The Demise of Our Cultural Rights (and Cultural Heritage?)
“Our scattershot cultural policy has failed to balance the public interest with the marketplace,” writes Bill Ivey in his Arts, Inc.: How Greed and Neglect Have Destroyed Our Cultural Rights (Berkeley: University of California Press, 2008). Ivey, the former chairman of the National Endowment for the Arts, carefully follows the growing corporate ownership of our documentary heritage, creative arts, and art of lasting value (like classical music) and the fading cultural and other institutions that collect and care for them. Adding to the growing literature about intellectual property, most of it quite pessimistic, Ivey also spends considerable energy considering the cultural heritage, a topic that will be of interest to archivists.

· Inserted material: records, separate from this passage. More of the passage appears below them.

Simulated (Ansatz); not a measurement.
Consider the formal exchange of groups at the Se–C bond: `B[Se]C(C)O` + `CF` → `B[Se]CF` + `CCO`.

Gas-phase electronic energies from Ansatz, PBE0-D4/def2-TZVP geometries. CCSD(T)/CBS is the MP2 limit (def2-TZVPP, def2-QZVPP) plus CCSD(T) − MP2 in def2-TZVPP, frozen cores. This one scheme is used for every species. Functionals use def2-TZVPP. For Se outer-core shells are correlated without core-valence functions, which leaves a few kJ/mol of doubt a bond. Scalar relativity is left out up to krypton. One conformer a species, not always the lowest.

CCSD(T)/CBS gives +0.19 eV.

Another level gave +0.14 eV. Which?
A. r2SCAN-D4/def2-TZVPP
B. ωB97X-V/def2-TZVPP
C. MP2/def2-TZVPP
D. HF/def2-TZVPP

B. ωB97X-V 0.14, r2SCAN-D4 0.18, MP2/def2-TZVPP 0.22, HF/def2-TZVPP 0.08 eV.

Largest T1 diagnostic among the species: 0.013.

Early on, Ivey notes that “early archives” were often “labors of love created by devoted fans of history and art” but now “it’s business” (p. 35). Much of the author’s attention is devoted to what corporations have done to our documentary heritage, and Ivey generally doesn’t pull any punches. Writing about music archives in the recording industry, Ivey believes that these archives are maintained by “low-level employees” unaware of the importance of what they have in their custody (p. 41). Expanding his perspective beyond this part of our cultural heritage, Ivey writes, “Most of America’s twentieth-century culture was produced by for-profit arts industries, and much of our cultural heritage has been no better treated than assets such as buildings and furniture” (p. 45) The non-profit organizations administering these archives also have struggled: “our under funded public and private archives have struggled to keep up with expanding collections, expensive technologies, and an increasingly burdensome intellectual property environment” (p. 45). Ivey notes that these archival programs have had particular difficulty dealing with the “intangible heritage,” the sounds, images, tapes, and films that are a critical part of our documentary heritage, and all parts of the heritage most often targeted by for-profits in terms of their controlling intellectual property.
One of the more interesting points Ivey makes is that the media industries are against the notion of preservation, according to him, because they fear a public backlash: “By revealing how much has been lost, how much has never been released, and, following decades of mergers and relocations, just how little record, film, and television companies know about what they do or do not own, the truth would produce public outrage” (p. 48). The source of this problem or approach is because the “preservation strategy” is “based on current market value. The result is at best a leaky sieve. Some treasures are saved, but others are mislaid, poorly stored, or locked up in service to profit” (p. 55). What makes this worse is that the nonprofit repositories have adopted the same approach: “Nonprofits are too often careless with historical assets, risk averse, and too often drawn to projects that have no real importance beyond an impact on the bottom line” (p. 217). As Ivey argues, this just is not going to work (at least if we concerned about the public good).
The warning in this book is that as the costs of getting access to and using the documents of our cultural heritage increase, we will see more of a “cultural divide.” “This cultural divide results in part from the scope of our current technological revolution,” Ivey argues, “but it has been exacerbated by business practices that shape both the production and the distribution of art products and by the introduction of high-end software programs that greatly expand the horizons of those affluent consumers who can buy in at the highest level” (p. 278). We now have a “growing, high-priced permission culture,” and to illustrate this point, Ivey puts in the costs involved in reproducing images in his book (and some of these costs are surprisingly high). Ivey does not write a gloomy assessment, but proposes a long list of actions that must or should be taken. Some strike me as idealistic, but his call for action and resistance is something archivists ought to read and reflect on. While professional associations, such as the Society of American Archivists, have been pretty good in issuing statements about some of these matters and even presenting testimony in Congressional hearings when needed, the real difficult task ahead is how individual archivists and archival programs are going to deal with the practical consequences of this commercialization of our heritage. And here there are no simple answers.